Fact: all the "performance degtadation on replicas" incidents since the end of June had LWLock spikes, most likely SubtransControlLock and, additionally, a long-running transaction (either autovacuum: ANALYZE or application-generated one)
@stanhu@cdu1 here is an addition to the table in the issue description, including some June and July incidents. It also includes some link corrections + info about long-running transactions (including both user-generated and, as we saw, autovauum: ANALYZE)
Though we don't see the wait_event there, only wait_event_type -- it's LWLock and endpoint values are "POST /api/:version/jobs/request", this matches the August events, so we can conclude with high confidence that those LWLocks were SubtransControlLock ones. For the last one, 2021-07-14 at ~18:10 UTC, it was manually proved that those LWLocks were indeed SubtransControlLock: gitlab-com/gl-infra/production#5152 (comment 629654474).

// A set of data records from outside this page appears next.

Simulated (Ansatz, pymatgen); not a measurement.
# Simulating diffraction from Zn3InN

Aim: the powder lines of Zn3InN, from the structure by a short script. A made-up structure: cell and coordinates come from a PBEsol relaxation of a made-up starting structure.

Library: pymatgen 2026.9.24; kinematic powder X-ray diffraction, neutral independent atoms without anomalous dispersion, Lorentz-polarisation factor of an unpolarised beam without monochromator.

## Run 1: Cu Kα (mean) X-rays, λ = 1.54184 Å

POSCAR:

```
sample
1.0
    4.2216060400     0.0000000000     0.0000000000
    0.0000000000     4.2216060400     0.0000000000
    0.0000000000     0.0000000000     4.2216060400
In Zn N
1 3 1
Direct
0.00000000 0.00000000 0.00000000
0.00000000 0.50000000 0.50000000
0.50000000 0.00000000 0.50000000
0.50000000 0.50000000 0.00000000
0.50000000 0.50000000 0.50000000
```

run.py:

I'm trying to understand the lock contention on the replicas (sorry if some of this was discussed; don't have much context since I was off until Monday), since the lock is SubtransControlLock, and we only try to acquire (and release after) the exclusive lock, when reading the pg_subtrans on disk - does this mean:
Only queries using subtransactions are affected? Reasoning here would be that only queries reading/writing subtransaction data should wait for this lock (although, have enough queries waiting for this lock, and the entire DB gets overloaded maybe)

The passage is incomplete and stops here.